In Lee et al. v. Binance, No. 22-972, 2024 U.S. App. LEXIS 5616, 96 F.4th 129 (2d Cir. March 8, 2024), the U.S. Court of Appeals for the Second Circuit reversed the district court’s dismissal of securities fraud class action claims against Binance, an international crypto-asset platform. The Court of Appeals held that purchasers plausibly alleged that transactions on the exchange which disclaimed having any physical location were domestic, thereby potentially subjecting Binance to U.S. securities laws.
Background
The dispute arose from purchases of “security tokens” (No. 22-972, slip op. at 7), a type of crypto-asset, sold on Binance’s platform. After the tokens lost significant value, purchasers residing in the United States filed suit alleging Binance unlawfully advertised, offered and sold the tokens without registering them as securities, in alleged violation of various state and federal securities laws.

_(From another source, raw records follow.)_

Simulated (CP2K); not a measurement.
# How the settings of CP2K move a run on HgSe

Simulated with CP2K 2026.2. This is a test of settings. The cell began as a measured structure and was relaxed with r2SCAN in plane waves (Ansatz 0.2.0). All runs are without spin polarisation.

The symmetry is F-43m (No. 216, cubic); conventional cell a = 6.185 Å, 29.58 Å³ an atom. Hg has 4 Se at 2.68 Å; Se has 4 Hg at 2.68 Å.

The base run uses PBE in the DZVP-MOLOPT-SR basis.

Binance filed a motion to dismiss the case or, alternatively, to compel arbitration. In 2022, the trial court (U.S. District Court for the Southern District of New York) granted the motion to dismiss, finding that the claims constituted an impermissible extraterritorial application of U.S. securities laws, and that purchasers’ federal claims fell outside the applicable statute of limitations. Plaintiffs appealed.
Decision
The court identified two transactional steps where irrevocable liability was incurred.
- The transactions at issue were matched, and became irrevocable, on servers provided by Amazon Web Services, a U.S.-based company
- Purchasers transacted on Binance from U.S. states, with Binance’s terms of use specifying that buy orders became irrevocable when sent
The court also found that federal claims for purchases made during the year before filing suit were timely.
Importantly, the court noted that Binance presented a unique set of facts: Binance disclaimed a physical headquarters in any geographic location. Courts are concerned with the application of U.S. laws to foreign entities when that enforcement would conflict with regulations in the country where the entity is headquartered. That concern was not present in Binance, according to the court, as Binance was purportedly not subject to regulation by any regime.
As a result, this decision is a narrow one and suggests caution when a trading platform disclaims having any physical location. The Binance court acknowledged that under a different set of facts, “it may not always be appropriate to determine where matching occurred solely based on the location of servers the exchange runs on.” Slip op. at 21. Nevertheless, platforms running on a decentralized exchange should be cognizant that server location is among the factors a U.S. court may consider in determining whether securities claims may be brought against them.
The takeaway
Although the ruling in Binance is narrow and fact-specific, it highlights several factors that crypto-asset platforms should consider.
- Server location: The location of servers where transactions are matched can influence whether transactions are considered domestic. This is particularly relevant for decentralized exchanges that, unlike traditional exchanges, may not have a single location where matching occurs. Platforms that are not registered in a certain country and/or disclaim any physical location, as in Binance, must be aware that server location can give rise to securities claims under the irrevocable liability test.
- User agreements: Where user agreements are signed and where purchases are placed are also important factors in determining where irrevocable liability was incurred. As with server location, the location where buy orders are placed will not necessarily be sufficient on its own to allege irrevocable liability. The Binance court found that the terms of use signed by purchasers from their respective U.S. states, which specified that buy orders became irrevocable when sent, combined with domestic payments made by purchasers in the United States, were sufficient to allege irrevocable liability.
- Regulatory compliance: Platforms should be aware that decentralized infrastructure does not automatically shield them from U.S. securities regulations. The Binance court acknowledged the sovereignty and comity concerns that underlie the application of the presumption against extraterritoriality to Exchange Act claims in the Supreme Court decision, Morrison v. National Australia Bank Ltd., 561 U.S. 247 (2010). When a foreign exchange is registered in a certain country, the application of U.S. securities laws risks incompatibility with the applicable laws of that country. Those concerns, however, diminish if a platform disclaims a physical location altogether. In Binance, the court made clear that disclaiming a physical location and denying the application of any other country’s securities regulations will not shield a platform from U.S. securities laws.
Conclusion
The Second Circuit’s decision in Lee v. Binance underscores the importance of understanding how various factors, including server location and user agreements, affect the application of U.S. securities laws to decentralized trading platforms. While the ruling is narrow, it serves as a crucial reminder for platforms to carefully consider their operations and legal strategies to ensure compliance with relevant regulations.